I have no idea who this commenter (Tamquam Leo Rugiens, a Christian/Catholic reference of some sort) is on Wretchard's website but I was struck by the thoughts expressed. So, I wanted to post the whole thing here and if someone knows the context of Tamquam Leo Rugiens, please advise. Also, I don't want to overlook the substance of the post -- I am fascinated by Nassim Nicolas Taleb:
There is no doubt but that a whole raft of government entities from
both the executive and legislative branches have left their
fingerprints on the housing bubble and the credit collapse. Whereas it
is important in many respects to pursue studies of who did what in
order to correctly remedy the situation and prevent it’s recurrence,
there is another side to the story that nobody seems to be talking
about.
Some time back Real Estate Commissioners across the country began
relaxing the requirements for licensing procedures. It got to be fairly
easy to become a licensed Real Estate Sales Person or Mortgage Broker.

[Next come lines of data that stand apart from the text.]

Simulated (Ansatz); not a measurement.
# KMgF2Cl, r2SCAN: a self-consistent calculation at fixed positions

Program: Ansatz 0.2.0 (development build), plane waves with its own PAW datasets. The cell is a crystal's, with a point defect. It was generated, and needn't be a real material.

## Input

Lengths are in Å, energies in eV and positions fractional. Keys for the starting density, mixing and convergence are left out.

And when the market got hot everybody and his brother saw that there
was money to be made in real estate so they jumped in. Many did so
without properly understanding or caring about the responsibilities of
the job. Many, a surprising number actually, jumped in without
bothering with the niggling formality of passing the real estate exam
and getting a license. The result was a whole lot of people who
presented themselves as real estate professionals who were incompetent
and many were simply unscrupulous. The result was that a public that
perforce trusted an agent or mortgage broker to safely guide them
through the process wound up taking bad advice. And, in the case of
mortgage brokers in particular, advice that was not just bad but
positively rapacious.
Not a week goes by but that I don’t run into somebody who got an
adjustable mortgage who had been promised a 30 year fixed; who paid
double or triple or more the going rate for fees; a higher interest
rate than what they actually qualified for and were promised; who had
gotten a mortgage on the basis of fraudulent information; who had
hidden fees rolled into the loan; who bought a house only to discover
some major fault that had been hidden at the time of sale; who had paid
for services which were never rendered. On and on it goes. The FBI has
begun to go after some of these parasites, but meanwhile people are
losing their homes as a result of the illegal actions of these
unlicensed, improperly educated, improperly supervised so-called
professionals. It’s gotten almost as bad as politics, the reprehensible
behavior of 90% of these people make the rest of us look bad.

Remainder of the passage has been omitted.